Recently, mobile devices have seen a lot of improvements in computing power, user interfaces (e.g., smart phone touch screens), and bandwidth. This has made it possible to perform a wide range of information processing tasks on the go that previously had to be performed in the office. This has increased the importance of mobile information systems. Many mainstream requirements techniques were however developed before mobile information systems were in widespread use, and this also applies to the general requirements taxonomies [1, 2] mentioned above. To better understand the area of mobility-related requirements, we proposed a taxonomy for this in some previous publications [9, 10], and then in [11] we elaborated parts of this taxonomy further into requirements boilerplates (templates) in the style of [12]. However, none of these previous publications have evaluated empirically whether a taxonomy of mobility-related requirements would really help finding more requirements or specify them with better quality. This paper is the first step in such an evaluation, performing an experiment whether people will find more or better mobility requirements if provided with a taxonomy for that category of requirements than they would without it.
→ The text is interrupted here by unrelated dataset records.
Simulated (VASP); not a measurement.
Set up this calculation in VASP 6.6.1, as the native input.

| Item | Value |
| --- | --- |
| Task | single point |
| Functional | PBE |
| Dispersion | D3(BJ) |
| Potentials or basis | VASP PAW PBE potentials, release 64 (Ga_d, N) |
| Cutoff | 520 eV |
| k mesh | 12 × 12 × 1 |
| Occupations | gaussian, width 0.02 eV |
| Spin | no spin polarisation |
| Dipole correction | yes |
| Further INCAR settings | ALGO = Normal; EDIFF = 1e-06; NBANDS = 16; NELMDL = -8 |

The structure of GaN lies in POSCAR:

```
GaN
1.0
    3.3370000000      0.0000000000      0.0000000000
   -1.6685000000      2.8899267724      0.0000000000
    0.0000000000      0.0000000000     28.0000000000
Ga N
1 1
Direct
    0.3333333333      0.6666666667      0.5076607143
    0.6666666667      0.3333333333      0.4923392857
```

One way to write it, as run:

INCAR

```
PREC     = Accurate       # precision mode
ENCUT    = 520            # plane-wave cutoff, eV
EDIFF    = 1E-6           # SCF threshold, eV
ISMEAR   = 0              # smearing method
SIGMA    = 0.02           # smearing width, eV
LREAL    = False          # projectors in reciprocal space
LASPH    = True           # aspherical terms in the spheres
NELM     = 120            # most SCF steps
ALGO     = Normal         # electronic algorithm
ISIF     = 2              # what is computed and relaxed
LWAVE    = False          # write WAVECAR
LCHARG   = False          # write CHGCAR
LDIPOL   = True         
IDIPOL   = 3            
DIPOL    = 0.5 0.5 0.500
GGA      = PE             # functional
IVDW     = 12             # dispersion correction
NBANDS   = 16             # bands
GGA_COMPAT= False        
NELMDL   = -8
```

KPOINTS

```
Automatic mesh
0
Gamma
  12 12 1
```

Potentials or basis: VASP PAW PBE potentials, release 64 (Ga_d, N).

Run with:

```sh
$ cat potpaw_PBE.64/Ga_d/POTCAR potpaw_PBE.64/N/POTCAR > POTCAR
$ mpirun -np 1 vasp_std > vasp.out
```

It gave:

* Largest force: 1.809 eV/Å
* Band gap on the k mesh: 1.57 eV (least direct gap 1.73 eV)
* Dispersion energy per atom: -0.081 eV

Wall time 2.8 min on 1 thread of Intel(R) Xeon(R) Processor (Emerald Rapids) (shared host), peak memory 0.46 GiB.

The research questions for the experiment are as follows:RQ1.Does the taxonomy of mobility-related requirements help people finding more requirements?RQ2.Does the taxonomy of mobility-related requirements help people write requirements of better quality? In the context of this experiment, quality was defined in terms of relevance, testability, and clarity of the requirements.

The rest of the paper is structured as follows: Section 2 deals with background and related work in requirements taxonomies. Section 3 discusses research methodology. Section 4 presents the results, and Section 5 discusses threats to validity. Section 6 concludes the paper.

Before getting into the experiment part, a brief introduction of the Volere taxonomy and the proposed Mobility extensions will be useful. Volere [1] is well-known in the requirements field. In addition to the requirements taxonomy, which categorizes requirements as functional, data, or quality requirements (Figure 1) and breaks quality requirements into further subcategories, it also provides a requirements specification template that may be used with Requisite, DOORS, Caliber RM, IRQA, and other popular tools.

Volere does not have any particular category for mobility requirements, but it does include some other categories which are clearly related to this. In particular, the category “physical environment” may cover requirements that the system shall be used in, for example, wet, noisy, or warm settings. Also, categories like reliability, availability, and robustness—although generally relevant for all kinds of systems—will have special challenges for mobile systems, for example, because of poor or lost network coverage and various physical impacts on the equipment. Some of the requirements that might be captured as mobility requirements according to our taxonomy in [911] might therefore be represented in these categories in the Volere taxonomy.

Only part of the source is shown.